Compressed sensing (CS) is a signal processing framework which includes a growing body of techniques that undersample sparse signals and yet reconstruct them precisely. Such technique allows us to sample sparse signals beyond the traditional Shannon-Nyquist sampling theory demands. Namely, information on the signals is compressively acquired and preserved in sampled measurements where the sampling rate is less than the Nyquist rate. However, as compared to the traditional sampling framework, which can recover signals by using a simple low-pass filter, the task of CS recovery problem is complicated. The CS recovery problem is intuitively defined as an l_0-norm minimization. Solving the l_0-norm task is very limited in practice because it is a NP-complete problem. Therefore, several alternative recovery algorithms have been developed to relax the computational infeasibility of the l_0-norm task, such as l_1-norm minimization and greedy approaches; there has been a long and rich history of such approaches improving the recovery performance and the computational speed. Another line of the approaches is based on Bayesian philosophy. In the Bayesian framework, the sparse recovery problem is described as maximum-a-posteriori (MAP) or minimum-mean-square-error (MMSE) estimation problem, and its sparse solution then is sought by imposing a proper sparsifying prior probability density function with respect to the target signal. In this dissertation, we are interested in a class of Bayesian recovery algorithms applying strategy of belief propagation or message-passing, which have been known to have strong recovery ability and low-computational nature. We will study Bayesian message-passing algorithms to handle two types of the sparsity: direct sparsity and sparsity in finite differences. In addition, we extend our scope to a case where the target signal is a mixture of two sparse signals.

The first part of this dissertation discusses a low-computational Bayesian algorithm for the direct sparsity, called BHT-BP. In this framework, we consider LDPC-like measurement matrices which has a tree-structured property, and additive white Gaussian noise. BHT-BP has a joint detection-and-estimation structure consisting of a sparse support detector and a nonzero estimator. The support detector is designed under the criterion of the minimum detection error probability using nonparametric belief propagation (nBP) and composite binary hypothesis tests. The nonzeros are estimated in the sense of linear MMSE, where the support detection result is utilized. BHT-BP has its strength in noise robust support detection, effectively removing quantization errors caused by the uniform sampling-based nBP. Therefore, in the direct sparsity recovery, BHT-BP has advantages over CS-BP which is an existing nBP algorithm, being comparable to other recent CS solvers, in several aspects. In addition, we examine impact of the minimum nonzero value of directly sparse signals via BHT-BP, on the basis of the results of Wainwright et al. and Fletcher et al.. Our empirical result shows that variation of x_{min} is reflected to recovery performance in the form of SNR shift.
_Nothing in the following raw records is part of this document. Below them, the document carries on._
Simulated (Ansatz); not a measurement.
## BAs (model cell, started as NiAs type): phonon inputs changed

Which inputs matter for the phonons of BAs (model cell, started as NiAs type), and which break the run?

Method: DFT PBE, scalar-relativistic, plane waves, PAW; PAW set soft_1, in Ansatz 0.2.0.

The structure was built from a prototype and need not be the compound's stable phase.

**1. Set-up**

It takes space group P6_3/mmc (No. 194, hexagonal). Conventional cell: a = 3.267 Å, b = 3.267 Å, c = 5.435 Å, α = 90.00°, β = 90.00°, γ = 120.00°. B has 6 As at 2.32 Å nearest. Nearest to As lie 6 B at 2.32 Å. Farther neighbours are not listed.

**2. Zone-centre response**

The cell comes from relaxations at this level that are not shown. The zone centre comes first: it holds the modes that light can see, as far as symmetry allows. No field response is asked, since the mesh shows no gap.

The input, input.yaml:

The second part proposes a fast approximate message-passing (AMP) algorithm for solving CS recovery problems with 1D-finite-difference sparsity in term of MMSE estimation. The proposed algorithm, named ssAMP-BGFD, is low-computational with its fast convergence and cheap per-iteration cost, providing phase transition nearly approaching to the state-of-the-art. The ssAMP-BGFD algorithm is originated from a sum-product message-passing rule, applying a Bernoulli-Gaussian (BG) prior, seeking an MMSE solution. The algorithm construction includes not only the conventional AMP technique for the measurement fidelity, but also suggests a simplified message-passing method to promote the signal sparsity in finite-difference. Furthermore, we provide an EM-tuning methodology to learn the BG prior parameters, suggesting how to use some practical measurement matrices satisfying the RIP requirement under the ssAMP-BGFD recovery. Extensive empirical results confirms performance of the ssAMP-BGFD algorithm, in phase transition, convergence speed, and CPU runtime, compared to the recent algorithms.

In the third part, we propose a faster AMP to solve the L_1-Split-Analysis for the 2D sparsity separation, which is referred to as MixAMP. We develop the MixAMP based on the factor graphical modeling and the min-sum message-passing. Then, we examine MixAMP for separation of two types of the sparsity mixtures: separation of the direct-and-group sparsity mixture, and that of the direct-and-finite-difference sparsity mixture. This case study shows that the MixAMP method offers computational advantages over the conventional first-order method, TFOCS.